Getting a new business going is never easy, of course, especially when you're trying to set both style and sustainability trends. Though Turkey is the world's number-one producer of organic cotton, most of it is exported abroad, leaving a lack of supply in the past for the domestic market. And with big brands like H&M; and Mavi (one of the few Turkish clothing companies using organic cotton) snapping up mass amounts, it's harder still to find a producer willing to sell in the small quantities a start-up like Boa needs. Fortunately, the cousins had a family connection.
Organic Cotton T-Shirts
Sena, who designs the clothes, comes from a line of tailors. But it was Seray's father's textile business that provided the "in" -- and part of the inspiration -- the pair needed. His company was making organic cotton T-shirts for export to Switzerland, and when the two young women started talking about putting Sena's illustrations on some shirts, he was the one who suggested they make them organic. The family business now produces Boa's 100 percent organic T-shirts, dresses, light jackets, and other items, all hand-printed with organic dye from Turkey using in-house printers.
© Boa Studio. Boa's 'Işık' ('Light') top.
The whimsical imagery is key to Boa's style, which Sena and Seray describe as "simple designs, enriched with illustrations," though their line -- which includes jumpsuits and capes -- is deliberately not the "basic and boring" organic clothes they complain about seeing online. When we met last week, Seray was wearing one of their squared-off tees with soft, unfinished edges and snaps up the side -- "we're even getting rid of the stitches," she laughed.
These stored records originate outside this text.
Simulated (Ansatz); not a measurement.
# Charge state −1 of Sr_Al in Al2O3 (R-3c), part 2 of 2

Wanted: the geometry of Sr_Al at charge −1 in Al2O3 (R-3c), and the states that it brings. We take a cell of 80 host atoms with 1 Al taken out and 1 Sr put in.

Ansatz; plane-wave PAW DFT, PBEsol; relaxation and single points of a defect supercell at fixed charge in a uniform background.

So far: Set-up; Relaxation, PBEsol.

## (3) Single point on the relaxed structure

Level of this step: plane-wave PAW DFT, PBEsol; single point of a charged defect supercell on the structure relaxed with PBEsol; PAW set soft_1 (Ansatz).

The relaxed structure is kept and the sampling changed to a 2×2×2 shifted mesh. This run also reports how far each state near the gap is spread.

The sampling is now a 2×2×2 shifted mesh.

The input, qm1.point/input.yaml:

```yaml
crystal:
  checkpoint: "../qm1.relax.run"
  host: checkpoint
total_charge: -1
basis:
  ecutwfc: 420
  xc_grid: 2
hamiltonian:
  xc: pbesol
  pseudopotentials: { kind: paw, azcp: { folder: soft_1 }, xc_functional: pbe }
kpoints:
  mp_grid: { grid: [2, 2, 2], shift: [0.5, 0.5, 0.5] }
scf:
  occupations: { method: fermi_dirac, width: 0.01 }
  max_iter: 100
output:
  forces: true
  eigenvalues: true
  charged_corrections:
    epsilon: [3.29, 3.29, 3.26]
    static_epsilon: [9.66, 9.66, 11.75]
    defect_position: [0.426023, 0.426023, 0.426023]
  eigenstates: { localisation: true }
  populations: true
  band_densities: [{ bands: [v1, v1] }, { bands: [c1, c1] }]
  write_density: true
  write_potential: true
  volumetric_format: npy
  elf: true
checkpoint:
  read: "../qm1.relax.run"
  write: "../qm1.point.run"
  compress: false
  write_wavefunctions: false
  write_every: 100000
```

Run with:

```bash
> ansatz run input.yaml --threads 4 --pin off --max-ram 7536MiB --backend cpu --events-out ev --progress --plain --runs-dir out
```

Finding A Market In Turkey
Though their clothes would fit in perfectly in the boutiques in San Francisco's Mission District and other hipster neighborhoods in the United States, local designers like Boa, founded in 2007, are still finding their market in Turkey. The Beyoğlu shop Lazy, which started carrying the pair's designs last summer, is a trendsetter in terms of showcasing locally made clothes, shoes, and bags. And while it can be a hard sell getting people used to grabbing 5-lira T-shirts off street-side stands (myself included) to pay more for innovative and eco-friendly clothing, Boa also faces the opposite problem at one of its new locations.
© Boa Studio. More Boa designs.
Getting their clothes into the chic Turkish department store Beymen was a coup -- a "turning point," Sena and Seray call it -- but next to all of the high-end items on display, their reasonably priced fashions look almost too cheap. There's no chance of Boa turning couture, though. "We want design to be within people's reach," something that is a part of their daily lives, Seray says.
New Designs For The Fall
As they work on their new line for fall, and try to expand their brand -- lauded by the trend-watchers at Pukka Living and Inhabitat, and set to appear alongside Mavi on a "eco-chic" page in the September issue of InStyle Turkey -- both domestically and internationally, the Boa founders neglect neither big dreams nor small details.
One minute they're brainstorming eco-friendly packaging alternatives, the next minute Seray has stars in her eyes as she talks about how cool it would be to open a entire store for eco-friendly fashion, like Wertvoll, the Berlin shop that recently picked up their line. Sena has even more ambitious ideas to someday found a sort of eco-village/university where students work the land while learning about the environment. And, undoubtedly, while wearing comfortable, but stylish clothes.